Kalam for bridging divide between urban, rural areas

June 27, 2011 12:07 am | Updated 12:07 am IST - DINDIGUL:

A.P.J. Abdul Kalam, former President, interacting with students at the 11th Science Congress held at Gandhigram Rural Institute near Dindigul on Sunday. Photo: G. Karthikeyan

A.P.J. Abdul Kalam, former President, interacting with students at the 11th Science Congress held at Gandhigram Rural Institute near Dindigul on Sunday. Photo: G. Karthikeyan

Providing roads, communication, knowledge and economic connectivity to all villages and bridging social and economic gap between urban and rural areas were the need of the hour to make the nation strong and powerful. Tamil Nadu's decision to implement Providing Urban Amenities in Rural Areas (PURA) scheme would make it a model State in the country as it would certainly bring a desirable social, economic and scientific change, said former President of India A.P.J. Abdul Kalam.

Inaugurating 11th Science Congress at Gandhigram Rural Institute near here on Sunday, he said that implementing PURA would change not only change villages but integrate education and research departments, entrepreneurs, agriculturists, self-help groups and youths to work for uplift of in all sections. Tamil Nadu would be a role model for other States.

Scientific solutions and technological support were important for rural development. “We need to chalk out a programme to equip every village in the district to manufacture one quality product with the help of domestic and foreign entrepreneurs. All villagers should be trained to produce it. Quality should be on par with private companies.”

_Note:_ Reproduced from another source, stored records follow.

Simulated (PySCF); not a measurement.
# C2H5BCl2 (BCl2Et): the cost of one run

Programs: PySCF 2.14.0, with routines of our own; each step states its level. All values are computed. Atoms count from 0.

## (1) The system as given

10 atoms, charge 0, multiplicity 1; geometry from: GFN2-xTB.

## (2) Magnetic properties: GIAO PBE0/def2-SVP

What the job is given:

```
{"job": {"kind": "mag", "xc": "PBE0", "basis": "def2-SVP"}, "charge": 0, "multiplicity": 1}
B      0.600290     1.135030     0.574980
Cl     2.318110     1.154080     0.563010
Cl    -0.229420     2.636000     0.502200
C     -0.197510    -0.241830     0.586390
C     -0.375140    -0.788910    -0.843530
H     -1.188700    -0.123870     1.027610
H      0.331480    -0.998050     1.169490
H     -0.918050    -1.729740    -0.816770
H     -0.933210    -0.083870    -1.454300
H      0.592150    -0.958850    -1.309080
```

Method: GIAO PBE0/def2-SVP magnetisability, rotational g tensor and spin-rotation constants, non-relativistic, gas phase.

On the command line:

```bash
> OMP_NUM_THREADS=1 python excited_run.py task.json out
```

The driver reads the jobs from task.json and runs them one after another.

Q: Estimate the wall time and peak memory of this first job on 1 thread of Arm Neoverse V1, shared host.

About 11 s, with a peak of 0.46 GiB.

Universities and research institutions should take outcome of researches to the village. Opportunity should be created for exports. Such measure will create sustainable job opportunities to rural youth. MBA students should feed market information to them continuously. Such activities, I hope, will spread to all villages in Tamil Nadu, he hoped. “Development of science and technology are essential for village development.”

Problems of six lakh villages should be analysed and scientific solutions should be found to upgrade villages.

Universities, central and State governments, industrial houses and banks should join hands with research students to take up research work to solve challenges faced by rural mass. If you succeed in this goal, you will even solve many global problems.

“If we achieve 10 per cent GDP growth and sustain it for next decade, we can bring up people below poverty level, increase jobs, scale up individual income, develop agriculture, education, research, health care, water facility, power and industrial development, provide all urban facilities at villages and create a knowledgeable society,” Dr. Kalam said. “We can create India run by a responsible, transparent and corrupt free administration.”

Infrastructure unsuitable for development, unfulfilled land reforms, insufficient financial reforms, unbridled government expenditure, shortage of quality human resources and weakness in not taking government schemes fully to people were barriers before us, he stated.

Kundrakudi Ponnambala Adigalar said spiritualism blended scientific development would bring a sustainable change in the society. Earlier, Dr. Kalam interacted with his teacher Chinnappar at the venue. Vice-Chancellor Soma Ramasamy presided.